The Problematic and Pragmatic Pedagogy of World Literature
Keywords:
World Literature, American University of Beirut, Pedagogy, Emily Apter, David DamroschAbstract
In addressing the reemergence of world literature as a discipline, critics such as Emily Apter and Gayatri Spivak gesture to the problem of the scale of world literature in trying to preserve the value of localized knowledge. For them, deploying English as the language of instruction in world literature courses around the globe disincentivizes the learning of multiple languages in favor of a deceptively assessable English that elides idiom, style and cultural specificity.

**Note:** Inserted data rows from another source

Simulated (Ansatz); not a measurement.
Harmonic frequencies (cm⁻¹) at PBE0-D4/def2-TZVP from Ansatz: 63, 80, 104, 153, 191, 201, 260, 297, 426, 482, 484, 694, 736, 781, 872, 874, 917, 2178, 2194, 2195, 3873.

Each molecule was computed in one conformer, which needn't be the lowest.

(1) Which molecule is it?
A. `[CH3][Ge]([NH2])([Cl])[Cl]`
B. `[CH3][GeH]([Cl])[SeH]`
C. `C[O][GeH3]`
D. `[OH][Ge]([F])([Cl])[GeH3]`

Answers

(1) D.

This article seeks to examine the above critique conjunction with the triumphalism of the world literature movement as articulated by David Damrosch, Franco Moretti, Pascale Casanova and Wai Chee Dimock. As a case study, the article scrutinizes the large-scale English department curriculum changes at the American University of Beirut (AUB) as an Anglophone institution in a non-Anglophone country devoted to scholarship in the humanities. The AUB example exposes the inherent tensions in the desire of global Anglophone institutions to keep abreast of theoretical and pedagogical developments while retaining strong local cultural ties. Ultimately, the article argues that despite the inherent dangers of world literature in its current conceptualization, it offers one of the few overarching pedagogical tools on the ground to study a temporal and geographic breathe of literature that would otherwise be inaccessible to students.